I think that captures basically how such a Query would work - one pass over the index to gather documents, then participate in "normal" query processing. I did write such a GlobalDocIdQuery to support this at one point during experimentation. One drawback there is you need a special query-formation process; it wouldn't be enough to run a query parser over an incoming serialized query. We could also consider performing the knnSearch during Query.rewrite() somewhat analogous to how MultiTermQueries work. I guess I'm not sure why we need to be concerned about the issue that the Query's matches are dependent on the index content. Is that an invariant that we rely on anywhere? Caching maybe?

asfimport commented 3 years ago

Adrien Grand (@jpountz) (migrated from JIRA)

Yes, caching relies on it though we always use rewritten queries as cache keys so I might be over-zealous as it doesn't look like what you are considering would be worse than all the rewrite methods we have that select terms to keep based on global index statistics.

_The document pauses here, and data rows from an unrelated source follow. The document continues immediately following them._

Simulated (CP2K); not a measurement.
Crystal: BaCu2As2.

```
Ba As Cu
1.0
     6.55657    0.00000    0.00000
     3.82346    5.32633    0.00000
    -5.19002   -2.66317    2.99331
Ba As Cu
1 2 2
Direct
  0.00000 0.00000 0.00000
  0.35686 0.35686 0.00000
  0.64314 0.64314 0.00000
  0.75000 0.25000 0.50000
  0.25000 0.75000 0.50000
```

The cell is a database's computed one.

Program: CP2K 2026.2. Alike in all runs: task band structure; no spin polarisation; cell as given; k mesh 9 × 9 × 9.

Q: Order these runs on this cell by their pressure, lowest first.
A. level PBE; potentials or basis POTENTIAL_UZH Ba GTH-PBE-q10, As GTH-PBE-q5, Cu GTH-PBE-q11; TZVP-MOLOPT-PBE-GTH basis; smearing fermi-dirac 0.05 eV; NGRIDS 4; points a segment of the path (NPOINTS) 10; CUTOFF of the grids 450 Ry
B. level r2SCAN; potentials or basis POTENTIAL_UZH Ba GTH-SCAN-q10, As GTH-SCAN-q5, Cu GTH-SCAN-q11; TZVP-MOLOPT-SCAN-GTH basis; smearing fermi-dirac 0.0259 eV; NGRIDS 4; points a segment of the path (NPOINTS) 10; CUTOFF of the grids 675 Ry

asfimport commented 3 years ago

Michael Sokolov (@msokolov) (migrated from JIRA)

Doing nn vector search during rewrite has one significant drawback, which is that rewrite() cannot make use of IndexSearcher's executor to perform concurrent searches across segments (or slices), whereas an implementation that does the search in createWeight will naturally get executed concurrently when IndexSearcher is configured for that.

To fix that would require some substantial change to pass an executor to Query.rewrite, which seems kind of overkill at this point. Instead, perhaps we can implement the createWeight version that supports concurrency and define equals(Object) and hashCode() to use object identity in order to prevent spurious caching.

asfimport commented 3 years ago

Michael Sokolov (@msokolov) (migrated from JIRA)

Thinking about how to make the scores be commensurate across different indexes for the same query ... in the case of dot product there's no issue since we assume all vectors are unit length (otherwise the dot-product similarity makes no sense), scores are always between 0 and 1 and there is no need for inversion or normalization. For the Euclidean distance, because we invert the scores to negative in order to sort descending, we need some way to normalize to make them non-negative.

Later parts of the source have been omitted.